Being a child of an aging adult/parents is a matter of teamwork. I feel sorry for only children. I realize now that I should have had more children but when my husband suggested 5 or 6, 2 seemed right for me at the time. Now I am wishing I had more for their sakes.
My sister and brother and I are a team. Every now and then one of us will take one for the team, like my sister is doing now, and take on my parents or my Dad alone. Since the three of us siblings live in three different states, our team rarely plays together, ours is more of a 'tag in' effort.
My brother takes our Dad on alone all the time. It has a lot to do with their relationship, and the desire to give my Mom a reprieve. My brother is one of few people (if not the only one) who can A. tell my Dad anything to his face B. not take Dad's reaction personally C. carry or pick my Dad up off the sidewalk and D. call Dad on any of his antics. Me? I am still wrapping my head around the Dad of my childhood versus the Dad of my forties. Matthew, my brother, has the ability to finish construction on a house, govern our Father and keep him from undoing what construction has been done, be in a foreign state, and have his car stolen all at once. God love him.
Laura takes my parents on daily and weekly. She is the goto for appointments, holidays, and throws in trips to Costco and still remembers to ask them if they want to get together and play cards. She truly is the favorite.

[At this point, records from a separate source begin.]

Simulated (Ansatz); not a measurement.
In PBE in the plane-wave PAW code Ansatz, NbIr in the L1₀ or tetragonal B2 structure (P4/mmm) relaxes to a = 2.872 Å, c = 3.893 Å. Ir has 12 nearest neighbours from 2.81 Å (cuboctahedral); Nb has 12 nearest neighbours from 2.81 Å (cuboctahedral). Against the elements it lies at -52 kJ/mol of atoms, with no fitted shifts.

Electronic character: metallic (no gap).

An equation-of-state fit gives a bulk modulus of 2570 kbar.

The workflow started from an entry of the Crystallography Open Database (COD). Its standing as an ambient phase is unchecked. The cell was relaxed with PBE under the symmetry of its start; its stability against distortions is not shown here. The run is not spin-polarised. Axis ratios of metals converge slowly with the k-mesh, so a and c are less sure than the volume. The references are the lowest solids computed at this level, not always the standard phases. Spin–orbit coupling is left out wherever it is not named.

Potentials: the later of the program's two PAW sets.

Me? I do the extended visits. My parents want to come and stay with my family for weeks at a time just to be with us. Or we travel to see my parents for a week or two. Since my parents are my kids only grandparents, it is a great idea, but one that becomes strained quickly. My independence gets in the way. My control freaky-ness stresses me out when I suddenly am thrust into the I am the decision maker, but also the child role.
Add all of us together, the three of us get by week by week and month by month to help our parents out as much as we can.